Catholic Sentinel photo by Jon DeBellisEvan, Dede and Molly Morris.
Catholic Sentinel photo by Jon DeBellis
Evan, Dede and Molly Morris.
For Dede Morris, a member of St. Pius Parish in Northwest Portland, life has presented more than its share of challenges the past few years.

Six years ago, her husband Bob lost his job. Then, a persistent cough that had been bothering him turned out to be pulmonary fibrosis. He died six months later. Dede lost her job soon after that.

Her son, Evan, and daughter, Molly, had just lost their father, and now, there was a possibility they’d lose their home.

“I don’t think it ever really tested my faith,” said Dede. “There were a lot of things going on and a lot of ‘how much more can we take?’ being asked,” she said.

She began seeing a counselor, who happened to be Catholic. The counselor advised, “You have every right to feel that you’re alone, but you’re not. God’s going to help you figure it all out.”

Dede’s own faith, and the help of her parish and Catholic schools helped her through.

Catholic families across western Oregon are struggling. Job losses, deaths, financial problems, marital problems are all challenges to family life. Whether the challenges come in the form of Catholic school tuition payments, contributions to the parish, a decline in emotional and spiritual health — faith and community can work to keep families together.

For Dede, it was important to her that her children maintain continuity at St. Pius school, but affording Catholic education was becoming an impossibility.

Mary Thompson, St. Pius principal, approached the family and offered to let Dede pay what her family could. The school gave the family tuition assistance to make up for the rest.

Dede, who had served on the parish’s finance committee before, knew about tuition assistance, but never thought her family would need the help.
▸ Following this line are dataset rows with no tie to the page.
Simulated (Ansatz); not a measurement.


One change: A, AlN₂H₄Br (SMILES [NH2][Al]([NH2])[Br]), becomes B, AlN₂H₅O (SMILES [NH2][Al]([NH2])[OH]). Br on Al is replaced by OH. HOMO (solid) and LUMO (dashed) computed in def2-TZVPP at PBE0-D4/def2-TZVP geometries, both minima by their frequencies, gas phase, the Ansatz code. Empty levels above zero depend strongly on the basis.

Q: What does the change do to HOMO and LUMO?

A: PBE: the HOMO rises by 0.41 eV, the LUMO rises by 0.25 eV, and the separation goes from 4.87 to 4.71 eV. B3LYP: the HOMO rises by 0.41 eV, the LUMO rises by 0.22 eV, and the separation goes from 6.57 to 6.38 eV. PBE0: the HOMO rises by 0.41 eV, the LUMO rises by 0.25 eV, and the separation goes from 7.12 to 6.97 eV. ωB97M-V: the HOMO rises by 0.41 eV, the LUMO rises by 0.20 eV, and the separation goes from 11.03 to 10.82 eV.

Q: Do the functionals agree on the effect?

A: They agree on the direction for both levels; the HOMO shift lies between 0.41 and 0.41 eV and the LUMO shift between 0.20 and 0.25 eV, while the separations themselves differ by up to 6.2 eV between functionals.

“Mary just made it happen and never made me feel like I should be embarrassed,” said Dede. “She just accepted what we could pay and was willing to work with us.”

Dede says even though she had family in town, the St. Pius community was crucial to her family’s healing.

“People took the kids for play dates, provided meals when Bob passed away,” she said. “It was wonderful knowing that people were there.”

Archdiocesan Catholic schools help families with tuition assistance every year.

The Salem Catholic Schools Foundation’s Emergency Tuition Assistance Fund is observing 20 years of making funds available for families who face trying circumstances.

The foundation also has regular tuition assistance for families in need. In the past year, it has provided more than $100,000 in regular tuition assistance and scholarships for our four Salem-area Catholic schools.

This year, the foundation added Sacred Heart School in Gervais to the group of schools eligible to request emergency tuition assistance.

“There was a time when church subsidies were so great that parents had to pay very little for their children to attend Catholic schools. Those days are long gone.,” said Kevin Mannix, president, Salem Catholic Schools. “But, lay Catholics have stepped in to make a tremendous difference.”

Paul Hogan, principal at Jesuit High School in Portland, says at least 25 percent of families receive tuition assistance at Jesuit.

“Our admissions process is need-blind,” says Hogan. “In deciding which students to accept, we don’t look at a family’s ability to pay. We look at their faith life, whether they are Catholic, or have a strong religious tradition of another type, as well their academics. Part of our social justice mission here at Jesuit is to serve the church; to serve society — to make sure that families can afford a good Catholic education.”

To accomplish this task, Jesuit High has an enthusiastic development staff that helps raise money throughout the year for tuition assistance programs.  

At De La Salle North Catholic High School, the Cristo Rey initiative allows staff to focus on students in financial need. Close to seventy-five percent of the De La Salle student body population qualifies for the Federal Free and Reduced Lunch Program. Some families pay only $10 per month.

De La Salle students work at more than 80 companies around the Portland area throughout the school year. The work students do generates almost $2 million to help fund the school and pay for their educations. Some students even land Christmas break, spring break or summer time jobs with the companies they work for; money earned during this vacation time is theirs to keep and helps their families.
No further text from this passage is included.